Idris: You’ve worked with everyone. I mean, do you find it easy to collaborate, sort of looked up how you and John would sit somewhere to make a song, and he’d finish your lines, and you’d finish his lines. But other collaborative processes? Are they like that?
Paul: No. In a word. You know me and John was special. We grew up, wrote our first little songs cappetta together, so that was totally something else. And you can’t repeat.
Idris: You can’t do that with everyone.
Paul: You can’t. When we first went to America, people say who writes the words and who writes the music, Lennon and McCartney? And we said, well, we both write both. And they would say “What?”, because it wasn’t the tradition. There was always a lyricist in music. We said, “there’s no formula”. And we always said, The day we get a formula, we’ll break it. Because it’s not a good idea to have one.
Idris: But if you if you do get a formula, just pass it on. Don’t rip it up quite!

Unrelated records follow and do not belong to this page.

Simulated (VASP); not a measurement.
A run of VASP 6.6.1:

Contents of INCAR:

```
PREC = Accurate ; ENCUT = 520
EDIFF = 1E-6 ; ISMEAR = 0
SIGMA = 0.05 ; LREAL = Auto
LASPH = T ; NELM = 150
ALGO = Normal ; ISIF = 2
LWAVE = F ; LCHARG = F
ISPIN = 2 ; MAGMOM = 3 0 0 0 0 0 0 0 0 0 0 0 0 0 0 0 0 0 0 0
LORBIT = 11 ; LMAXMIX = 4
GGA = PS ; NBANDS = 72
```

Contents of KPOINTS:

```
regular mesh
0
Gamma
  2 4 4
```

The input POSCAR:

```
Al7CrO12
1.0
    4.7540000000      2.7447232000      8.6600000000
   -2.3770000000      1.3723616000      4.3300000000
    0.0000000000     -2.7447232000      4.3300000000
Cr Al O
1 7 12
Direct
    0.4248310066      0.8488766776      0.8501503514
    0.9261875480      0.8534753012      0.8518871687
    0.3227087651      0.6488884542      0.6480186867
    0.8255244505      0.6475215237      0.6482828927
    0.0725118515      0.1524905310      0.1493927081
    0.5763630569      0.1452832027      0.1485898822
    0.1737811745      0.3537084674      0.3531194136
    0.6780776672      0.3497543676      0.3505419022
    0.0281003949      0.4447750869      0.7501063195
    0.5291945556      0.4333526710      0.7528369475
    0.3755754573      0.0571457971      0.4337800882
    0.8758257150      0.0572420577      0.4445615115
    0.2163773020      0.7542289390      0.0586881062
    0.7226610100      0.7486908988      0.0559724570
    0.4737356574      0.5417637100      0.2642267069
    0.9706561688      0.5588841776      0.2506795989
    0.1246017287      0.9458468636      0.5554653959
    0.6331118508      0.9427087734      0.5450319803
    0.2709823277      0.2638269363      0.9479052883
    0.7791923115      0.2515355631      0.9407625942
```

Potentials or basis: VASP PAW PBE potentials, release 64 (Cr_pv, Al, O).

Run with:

Paul: But yeah, I’ve worked with other people, you know, and it’s nothing like working with John. And the funny thing is, if someone says “should we write together?”, I expect it to just be like John. I expect I’ll start a little bit of something, and they’ll carry on. I worked with Kanye. And I bring my guitar. And I’m sitting around thinking “Okay, well, how do we do this?” And there was no rules. Obviously. I was sitting there wondering what we’re going to happen. I thought “if I go want to go, boom, bam, maybe that will go”. But it wasn’t like that. It was just… We talked, talked a lot. And his engineer recorded everything. But I came away thinking “Well, that didn’t work. It was nice to meet him but we didn’t write anything”. But then, like, about a month later, I got a song called “FourFiveSeconds” with Rihanna singing. And Kanye sent me that. So seriously I had to ring up and say “am I on this? Because I couldn’t hear me, you know?” Well, it turns out they said “Yeah, you’re the guitar player”. So there’s virtually only that one instrument. But that’s a way of working with Kanye, he’s a curator, he started as a producer. So he just takes all these ideas and pulls them together. He’s really good at that.
Idris: When you were in the Beatles, that three part harmony was a big part of your song pan out, right?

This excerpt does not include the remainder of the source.